Dear Issac,
I love reading your blog. I love seeing you on your blog. However, you've changed. You party and party and party and party. Non-stop.
You have a promising blog.
You used to be really invested in your blog.
What happened?
And another reads like this;
Issac ! Are you going to be the Singapore Lindsay Lohan partying all night long, partying everyday!?!
And then there's a comment written in my guestbook by my best buddy!
Its been a long time since I communicated with her! A really long time.
I guess she's right too. I've changed. Changed drastically. I miss the old me. I really miss the old me.
I just need one person to knock some sense into me.
There you are - my best buddy came.
She knocks some sense into me!
Good decisions come from disciplined thinking. If you follow the basic laws of decision making, most of your plans will work out. Think haphazardly when you make a decision and little of what you plan will pan out.
They are habit-forming. Each time you make the right decision, you gain the necessary self-confidence to keep making good decisions. That’s why following the laws of decision making is crucial.
Focus on the most important thing. This seems obvious, but it is the decision-making principle that is most often violated. People overload the decision-making process with so many variables that what’s really important gets lost.
Example: Most decisions only require you to answer one yes or no question, such as, Do we launch this product? But then someone says, What about this? and someone else says, What about that?

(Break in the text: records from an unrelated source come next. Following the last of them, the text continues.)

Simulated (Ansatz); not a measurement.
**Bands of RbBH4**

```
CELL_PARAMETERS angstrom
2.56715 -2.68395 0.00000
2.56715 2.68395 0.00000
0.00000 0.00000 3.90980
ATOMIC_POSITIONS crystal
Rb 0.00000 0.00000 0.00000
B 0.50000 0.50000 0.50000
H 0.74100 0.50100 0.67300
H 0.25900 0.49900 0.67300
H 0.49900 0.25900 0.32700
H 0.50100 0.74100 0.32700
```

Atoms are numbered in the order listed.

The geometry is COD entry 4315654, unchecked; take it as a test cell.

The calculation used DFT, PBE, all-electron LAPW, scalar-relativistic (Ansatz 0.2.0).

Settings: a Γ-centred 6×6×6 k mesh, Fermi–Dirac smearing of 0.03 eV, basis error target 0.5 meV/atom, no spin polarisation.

What should have been a straight-forward decision gets confused by minor considerations. You lose the focus for making the right decision.
In every decision, one factor usually is the most important. Close your eyes, and concentrate on that element, forgetting all other considerations. Once you’re focused only on what’s most important, the odds are you’ll make the right decision. Everything else is a detail.
I guess I have been vaguely making the right decisions and not differentiating what's right and wrong.